This is what happens when you mess with FASB

I’ve been meaning for a while to write a tongue-in-cheek post about how the real reason Joe Lieberman lost to Ned Lamont was his wrong-headed stance on stock-option expensing in the 1990s.

When the Connecticut-based Financial Accounting Standards Board proposed in the early 1990s that options grants be counted as a cost and subtracted from earnings, Lieberman led the successful charge in Washington to bully FASB into backing down. Among his most vocal partners in accounting crime was California’s Barbara Boxer, although I’m a little bit more sympathetic to her stance because it was pretty much impossible to find anyone in her (Northern) part of the state in the 1990s who wasn’t brainwashed into thinking that options had magical economic powers and expensing would kill the magic. Only after the corporate scandals of the early ’00s was FASB finally able to push through with options expensing (and even then Congress might have thwarted it if not for the resolute stance of, of all people, Alabama Republican Richard Shelby, chairman of the Senate Finance Committee).
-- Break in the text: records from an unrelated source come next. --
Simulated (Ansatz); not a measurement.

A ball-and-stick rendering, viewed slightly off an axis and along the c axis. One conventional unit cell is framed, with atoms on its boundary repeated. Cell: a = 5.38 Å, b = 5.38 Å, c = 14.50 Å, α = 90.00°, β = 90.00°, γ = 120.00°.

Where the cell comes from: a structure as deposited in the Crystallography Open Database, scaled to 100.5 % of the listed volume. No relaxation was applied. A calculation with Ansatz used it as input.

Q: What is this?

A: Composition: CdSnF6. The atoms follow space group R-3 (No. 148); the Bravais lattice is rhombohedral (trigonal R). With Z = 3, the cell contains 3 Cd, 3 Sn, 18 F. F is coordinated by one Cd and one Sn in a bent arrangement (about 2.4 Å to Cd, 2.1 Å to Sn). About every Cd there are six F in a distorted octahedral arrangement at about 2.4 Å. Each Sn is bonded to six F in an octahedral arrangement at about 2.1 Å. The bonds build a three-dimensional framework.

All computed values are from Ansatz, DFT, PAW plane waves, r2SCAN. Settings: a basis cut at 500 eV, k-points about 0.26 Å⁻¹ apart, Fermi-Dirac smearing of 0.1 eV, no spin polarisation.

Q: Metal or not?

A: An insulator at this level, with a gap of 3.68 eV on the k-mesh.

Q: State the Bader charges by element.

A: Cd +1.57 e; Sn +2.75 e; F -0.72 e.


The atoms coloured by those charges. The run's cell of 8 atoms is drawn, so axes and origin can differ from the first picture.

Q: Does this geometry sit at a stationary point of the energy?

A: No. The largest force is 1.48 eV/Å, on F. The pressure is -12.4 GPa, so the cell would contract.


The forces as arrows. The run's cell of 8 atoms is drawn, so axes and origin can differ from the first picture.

It turns out, though, that I’d been beaten to the punch. Jack Ciesielski today alerted readers of his often-entertaining accounting blog to an Aug. 9 post by economist Dean Baker on the topic.

Wrote Baker:

There may not have been a single person in the state of Connecticut who voted against Senator Lieberman yesterday because of his harassment of FASB. Other issues loomed larger. But those who think that honest accounting is essential to the working of the economy might believe that some justice was done in this election.

It turns out Baker wasn’t even the first to bring this up. On Aug. 6, a Daily Kos poster named Treebeard offered a detailed account of Lieberman’s role in the options travesty. So maybe the issue did swing a few votes (although I guess any Connecticutter reading Kos was already voting Lamont). In any case, watch out, Barbara Boxer. The accounting purists may be coming to get you.